Wednesday, May 13, 2009

Mobile broadband evolution maintains 24 percent rise in data revenues in 2008

UK: Over 15 percent of revenues generated by mobile operators globally came from non-voice services in 2008. According to the latest data made available by Informa Telecoms & Media’s World Cellular Data Metrics report, actual revenues comprising data services, reached $188.7bn in 2008, representing a 24 percent year-on-year increase.

“This is an important finding” commented Informa Telecoms & Media principal analyst, Nick Jotischky, “as non-voice services are becoming a central plank to mobile operator strategies at a time of increasingly high penetration rates, low voice tariffs and intense competition. Not only can data services help to keep the offerings of mobile operators more relevant and distinct from their competitors, but they can also help to raise ARPU levels and generate new customers.”

Looked at regionally, there is a considerable disparity in the significance of non-voice revenues –- at the top end, just over a fifth of the total $192.8bn revenues generated by mobile operators in North America in 2008 comes now from non-voice services as opposed to 5% of the $71.1bn revenues from mobile operators in Africa.

The majority of the $188.7bn of non-voice revenues are still SMS-based, but at the end of 2008, $75.1bn (40 percent) of this revenue was from non-SMS services. The deployment of advanced technologies (such as HSPA) and the growing demand for data-optimised devices such as Apple’s iPhone have helped to accelerate the level of non-SMS spend.

The advance of mobile broadband has been a key feature of the telecom industry in the past year with Informa putting the total number of subscriptions at 178.2m at the end of 2008. This represents extraordinary growth given that Verizon, the largest operator in terms of mobile broadband subscriber numbers (24.245m), only registered its first such subscribers at the end of 2004.

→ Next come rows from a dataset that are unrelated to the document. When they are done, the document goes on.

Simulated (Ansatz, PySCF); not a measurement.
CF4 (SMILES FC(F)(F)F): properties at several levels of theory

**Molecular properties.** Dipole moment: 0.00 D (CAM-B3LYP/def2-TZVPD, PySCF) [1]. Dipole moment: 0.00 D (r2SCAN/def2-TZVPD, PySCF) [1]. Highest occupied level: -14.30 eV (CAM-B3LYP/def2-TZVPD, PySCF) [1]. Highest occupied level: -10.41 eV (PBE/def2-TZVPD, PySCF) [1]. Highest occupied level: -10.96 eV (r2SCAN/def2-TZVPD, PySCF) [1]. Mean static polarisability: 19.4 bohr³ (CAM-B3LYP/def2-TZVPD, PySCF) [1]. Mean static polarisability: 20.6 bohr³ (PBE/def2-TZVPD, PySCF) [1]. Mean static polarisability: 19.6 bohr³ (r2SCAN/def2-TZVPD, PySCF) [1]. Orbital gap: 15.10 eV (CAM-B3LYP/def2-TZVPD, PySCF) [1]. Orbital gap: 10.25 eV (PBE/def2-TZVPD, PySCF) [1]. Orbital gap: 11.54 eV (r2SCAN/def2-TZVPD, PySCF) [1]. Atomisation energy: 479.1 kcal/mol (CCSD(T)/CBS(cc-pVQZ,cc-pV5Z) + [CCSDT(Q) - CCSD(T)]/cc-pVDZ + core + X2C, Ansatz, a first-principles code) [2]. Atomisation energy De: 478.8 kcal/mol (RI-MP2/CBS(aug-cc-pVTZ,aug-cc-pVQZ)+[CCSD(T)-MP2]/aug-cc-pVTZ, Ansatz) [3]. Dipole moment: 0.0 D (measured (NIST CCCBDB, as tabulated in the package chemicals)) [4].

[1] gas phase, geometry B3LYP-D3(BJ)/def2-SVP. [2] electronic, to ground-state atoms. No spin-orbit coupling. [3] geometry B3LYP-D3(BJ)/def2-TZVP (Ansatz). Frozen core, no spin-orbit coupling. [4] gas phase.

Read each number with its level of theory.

Given that it took the best part of 15 years to register the first 178m mobile subscribers globally, this represents a rapid evolution path for mobile broadband.

There are some warning signs, however, for the global mobile industry. There appears to have been a slowdown in data revenues reported by operators during the fourth quarter of 2008. Whilst, some of this can be explained away by currency fluctuations, there is a question over whether the global economic downturn has left its mark.

“Globally, data revenues remained flat in the fourth quarter at just below $49bn”, Jotischky comments, “and the fear is that global macroeconomic conditions have had an impact on discretionary consumer spend, and especially in North America and parts of Europe. If this trend continues into 2009, there is a real danger that any slowdown in non-voice usage will have an impact on mobile operator business strategies.”

Informa also publishes for the first time information on broadcast mobile TV networks. By the end of 2008, there were 26 live networks in deployment with the total number of subscribers reaching 27.718m at the end of 2008, of which over 21m subscribed to Japan’s 1Seg network, available on NTT DoCoMo, KDDI and Softbank networks.